Investor relations material shall be contained within a separate section of the Company's Web site and shall include a notice that advises the reader that the information posted was accurate at the time of posting, but may be superceded by subsequent disclosures. All data posted to the Web site, including text and audiovisual material, shall show the date such material was issued. Any material changes in information must be updated immediately. A log indicating the date that Material Information is posted and/or removed from the investor relations Web site will be maintained. The minimum retention period for material corporate information on the Web site shall be two years.
Disclosure on the Company's Web site alone does not constitute adequate disclosure of information that is considered material non-public information. Any disclosures of Material Information on its Web site will be preceded by the issuance of a news release.
The CEO or CFO shall also be responsible for responses to electronic inquiries. Only public information or information which could otherwise be disclosed in accordance with this disclosure policy shall be utilized in responding to electronic inquiries.
In order to ensure that no material undisclosed information is inadvertently disclosed, employees are prohibited from participating in Internet chat rooms or newsgroup discussions on matters pertaining to the Company's activities or its securities. Employees who encounter a discussion pertaining to the Company should advise the CEO and CFO immediately, so the discussion may be monitored.
COMMUNICATION AND ENFORCEMENT
This disclosure policy extends to all directors, officers, employees, consultants and authorized spokespersons of the Company. New directors, officers, employees, consultants and spokespersons will be provided with a copy of this disclosure policy and will be educated about its importance. This disclosure policy will be circulated on an annual basis and whenever changes are made.
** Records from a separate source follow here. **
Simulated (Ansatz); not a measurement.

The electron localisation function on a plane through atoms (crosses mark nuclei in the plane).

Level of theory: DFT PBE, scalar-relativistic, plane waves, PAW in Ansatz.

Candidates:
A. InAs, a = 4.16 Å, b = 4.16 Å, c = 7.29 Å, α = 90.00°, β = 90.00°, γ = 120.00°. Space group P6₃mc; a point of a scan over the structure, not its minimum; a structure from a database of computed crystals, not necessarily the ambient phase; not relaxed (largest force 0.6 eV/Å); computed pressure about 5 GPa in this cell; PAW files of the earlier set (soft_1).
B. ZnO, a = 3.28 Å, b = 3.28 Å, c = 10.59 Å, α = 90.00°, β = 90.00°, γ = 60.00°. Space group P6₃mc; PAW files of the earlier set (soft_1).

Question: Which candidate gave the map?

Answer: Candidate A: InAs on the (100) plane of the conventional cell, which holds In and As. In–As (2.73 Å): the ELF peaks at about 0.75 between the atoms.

Any employee who violates this disclosure policy may face disciplinary action up to and including termination of his or her employment with the Company without notice. The violation of this disclosure policy may also violate certain securities laws. If it appears that anyone subject to this Policy may have violated such securities laws, the Company may refer the matter to the appropriate regulatory authorities, which could lead to penalties, fines or imprisonment.